When we left the main road from the Puuc Route heading south, following the sign for Santa Rosa Xlapac, we knew it was going to be bumpy -- the guidebook said the road had deteriorated in the four years since it had been built. What we didn't know was how far it was possible for a road to deteriorate in four years. There were stretches where it was gone entirely, just dirt -- or mud. Others were almost worse, with just enough pavement to form a lattice of potholes. And then there were some good stretches -- with fallen trees on them.
But it was a beautiful drive. Yellow flowers bubbled over the edges of the roads, and birds, birds, birds -- herons flapping brown up out of the marshes, swifts, swallows, woodpeckers, hordes of the glossy black-blue birds that are everywhere in the Yucatan, vultures, and one flash of a mot-mot. And then, after a bouncy hour and a scattering of miserable tin huts with solar panels, the site itself, beautifully tended, with a lovely flower garden at the entrance. We were the first people there since 2:30pm the previous day, and those 2:30 visitors were the second in a week. Not surprising, given the road, but a shame, given the buildings -- great tall ones, one of which had two climbable interior staircases. The best buildings were covered with "Do not photograph" signs -- apparently because they don't want the in-progress restorations documented. When the restorations are done, though, these buildings are going to be spectacular--large square-topped pyramids with very steep sides.

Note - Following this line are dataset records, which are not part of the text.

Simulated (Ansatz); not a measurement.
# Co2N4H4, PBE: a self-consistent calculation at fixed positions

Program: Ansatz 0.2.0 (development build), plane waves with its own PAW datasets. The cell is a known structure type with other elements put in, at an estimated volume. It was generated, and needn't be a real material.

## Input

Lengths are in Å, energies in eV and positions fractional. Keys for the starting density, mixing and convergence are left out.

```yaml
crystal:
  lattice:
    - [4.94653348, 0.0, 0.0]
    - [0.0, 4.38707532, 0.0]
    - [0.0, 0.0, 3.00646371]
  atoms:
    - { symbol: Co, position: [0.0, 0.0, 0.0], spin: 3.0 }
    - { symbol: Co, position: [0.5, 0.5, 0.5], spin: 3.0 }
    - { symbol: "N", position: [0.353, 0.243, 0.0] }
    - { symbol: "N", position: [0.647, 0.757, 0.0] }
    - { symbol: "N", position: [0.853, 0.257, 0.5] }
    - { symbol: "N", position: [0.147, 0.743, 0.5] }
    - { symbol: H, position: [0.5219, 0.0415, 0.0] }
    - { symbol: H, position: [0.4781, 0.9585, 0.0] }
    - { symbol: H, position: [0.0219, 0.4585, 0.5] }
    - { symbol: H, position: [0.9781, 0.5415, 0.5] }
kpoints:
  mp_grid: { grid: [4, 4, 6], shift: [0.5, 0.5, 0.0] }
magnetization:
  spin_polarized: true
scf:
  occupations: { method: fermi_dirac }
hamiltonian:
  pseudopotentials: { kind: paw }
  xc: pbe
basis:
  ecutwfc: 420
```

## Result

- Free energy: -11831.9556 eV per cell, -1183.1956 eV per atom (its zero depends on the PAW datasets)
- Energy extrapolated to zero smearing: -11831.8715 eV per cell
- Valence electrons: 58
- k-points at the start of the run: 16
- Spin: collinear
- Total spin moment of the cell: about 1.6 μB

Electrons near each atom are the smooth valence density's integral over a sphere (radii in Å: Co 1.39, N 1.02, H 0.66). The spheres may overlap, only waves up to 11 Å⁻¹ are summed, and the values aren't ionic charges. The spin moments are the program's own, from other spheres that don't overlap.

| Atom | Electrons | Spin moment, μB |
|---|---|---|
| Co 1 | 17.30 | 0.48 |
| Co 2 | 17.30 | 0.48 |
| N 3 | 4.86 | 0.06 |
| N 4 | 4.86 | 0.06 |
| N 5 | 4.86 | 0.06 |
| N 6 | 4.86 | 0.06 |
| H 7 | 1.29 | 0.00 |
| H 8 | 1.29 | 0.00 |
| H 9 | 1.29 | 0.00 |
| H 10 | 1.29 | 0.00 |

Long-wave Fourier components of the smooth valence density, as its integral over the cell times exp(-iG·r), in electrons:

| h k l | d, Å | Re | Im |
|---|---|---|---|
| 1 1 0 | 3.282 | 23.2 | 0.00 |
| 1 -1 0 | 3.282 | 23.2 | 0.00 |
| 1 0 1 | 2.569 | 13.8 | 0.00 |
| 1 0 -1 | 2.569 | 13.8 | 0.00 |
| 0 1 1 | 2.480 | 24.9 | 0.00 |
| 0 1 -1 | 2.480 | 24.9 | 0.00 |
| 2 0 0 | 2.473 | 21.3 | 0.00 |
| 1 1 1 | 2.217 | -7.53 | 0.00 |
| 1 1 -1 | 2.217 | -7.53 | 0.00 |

The buildings at Santa Rosa Xlapac are carved with wonderful zigzags--none of the Chac-Mool hooked noses from further north, but elaborate geometrical carvings around doorways.
It was utterly peaceful there. It was too late in the day for many birds, but we got a few, plus lots of very leaf-like brown toads and one pretty snake.
It took us an hour to get back to the main road, so by the time we got to Ezbná, it was only forty minutes before closing. It's very different from Xlapac, both because it had a crowd of Mexican families visiting and because it's on another scale--the Acropolis there is enormous. Emphasized by the mowed lawns, it towers up like a baseball stadium or Mussolini's Typewriter in Rome. (Undaunted by its size, a very cute 2-year-old girl kept starting to climb up it; rather than heading her off, her parents helped her keep going -- very charming.) In a courtyard near the Acropolis are, remarkably, actual surviving stucco sculptures: giant red masks of the cross-eyed Sun God, protected by palm roofs from the elements.
We made the long haul that night to Escarcega; we got in late, but the drive is doable.